Session Information
ERG SES H 01, Curriculum and Education
Paper Session
Contribution
Over the last three decades, at the centre of reforms taking place in many national educational systems there were changes in literacy curricula and practices (Moss, 2009). Since the emergence of “literacisation” of education in the 1990s, literacy has become both a problem and a solution for many social and economic issues. In the 2000s, a “new literacisation” became evident in large-scale international assessments, and particularly in the OECD’s PISA, whereby OECD has been promoting a global curricular and cultural “isomorphism” (Selar & Lingard, 2014). This is within an endeavor to modernise national educational systems by upgrading literacy skills of human capital. Αlthough these policy agendas also attempt to support equity and social cohesion (European Commission, 2006; Field et al., 2007), their conceptualisations and their recontextualisations in national contexts raise issues of social justice (Lingard et al., 2014).
In the Greek national context, the current Greek language curriculum, introduced in the Greek compulsory education in 2003, is based on principles of interdisciplinarity and cross-curricularity, according to which boundaries between disciplines and school subjects should be fluid and penetrable (Koustourakis, 2007). The curriculum reform also draws on multiliteracy pedagogy, which conceives of literacy as a social practice, situated in local social and cultural contexts. This pedagogy is considered appropriate given the multilingual and multicultural nature of contemporary societies (Street, 2003). In 2011, in the context of an ambitious reform aiming to “modernise” Greek Education (Sifakakis et al., 2016), a supplementary curriculum gave an emphasis on the development of students’ communication skills, appropriate to the contemporary globalised world. Recently, in a different political context, new official guidelines appear to give Greek language teachers more autonomy in the selection of content and the pacing of teaching and learning.
This proposal presents the general framework of an ongoing research study on language literacy practices in Greek Lower Secondary Education (student age 12-15). The main research questions are as follows:
1. How are language literacy practices enacted in specific school contexts?

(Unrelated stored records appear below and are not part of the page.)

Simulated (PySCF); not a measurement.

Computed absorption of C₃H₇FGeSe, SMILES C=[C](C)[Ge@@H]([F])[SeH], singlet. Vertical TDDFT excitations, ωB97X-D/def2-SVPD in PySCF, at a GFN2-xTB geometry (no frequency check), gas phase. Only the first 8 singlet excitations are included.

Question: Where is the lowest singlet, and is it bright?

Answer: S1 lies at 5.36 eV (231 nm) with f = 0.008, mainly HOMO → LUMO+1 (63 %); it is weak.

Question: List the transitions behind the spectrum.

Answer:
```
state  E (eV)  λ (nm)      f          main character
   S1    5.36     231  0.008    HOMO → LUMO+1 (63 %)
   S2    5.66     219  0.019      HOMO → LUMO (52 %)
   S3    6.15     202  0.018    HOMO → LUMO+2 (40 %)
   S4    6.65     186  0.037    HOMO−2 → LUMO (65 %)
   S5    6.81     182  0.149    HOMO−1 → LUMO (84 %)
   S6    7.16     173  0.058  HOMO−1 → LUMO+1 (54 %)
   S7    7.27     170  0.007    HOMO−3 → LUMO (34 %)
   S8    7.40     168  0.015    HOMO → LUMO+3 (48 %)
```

2. To what extent do specific school contexts affect language literacy practices?, and
3. Which effects do language literacy practices have on students’ relationship with knowledge, especially those from low socio-economic backgrounds, diverse ethnic groups and other vulnerable categories?
The research takes as a starting point some critical scholars’ arguments that policies are enacted in specific school contexts through complex and multilayered processes of interpretation and recontextualisation (Ball et al., 2012). From their point of view, “context” is a multidimensional analytic device for theorising the specific, dynamic conditions and factors that shape policy enactements. Based on this work, I endeavour to conceptualise further the notion of context, by utilising Bernstein’s theory, which helps to link processes of macro and micro structuring of knowledge in school contexts in very productive ways.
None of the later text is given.